Cruella’s new partner in crime is Jean Pierre Le Pelt (Gerard Depardieu), a weasel poacher-turned-fur designer. When he first strides onto a fashion-show runway wearing a leopard’s head as a codpiece, Depardieu gooses life into the film. Alas, he soon proves a stock henchman, unamusing aside from his frenchified pronunciation of puppies as poopies.

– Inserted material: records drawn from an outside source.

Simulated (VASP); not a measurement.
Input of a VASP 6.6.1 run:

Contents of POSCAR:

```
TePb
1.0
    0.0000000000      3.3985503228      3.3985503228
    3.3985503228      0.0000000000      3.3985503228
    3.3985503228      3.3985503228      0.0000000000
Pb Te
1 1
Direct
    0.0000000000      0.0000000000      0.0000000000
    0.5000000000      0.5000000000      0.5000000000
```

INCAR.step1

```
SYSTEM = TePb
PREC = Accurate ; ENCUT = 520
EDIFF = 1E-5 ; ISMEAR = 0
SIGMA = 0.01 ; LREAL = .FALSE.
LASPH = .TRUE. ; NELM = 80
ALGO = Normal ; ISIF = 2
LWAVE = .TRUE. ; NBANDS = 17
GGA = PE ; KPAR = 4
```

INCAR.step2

Speaking of which, Depardieu’s most humiliating moment finds him falling face-first into a commode. That’s merely one of myriad slapstick scenes clumsily staged by director Kevin Lima, making his non-animated debut after working with Close on Disney’s Tarzan. He makes Stephen Herek (helmer of ’96’s 101) look like Hitchcock.
102 Dalmatians does boast an aptly cartoonish look. Cruella’s elaborate two-tone costumes have once again been cleverly designed by three-time Oscar winner Anthony Powell (Tess), yet Close’s performance remains monotonous. She always goes to 11.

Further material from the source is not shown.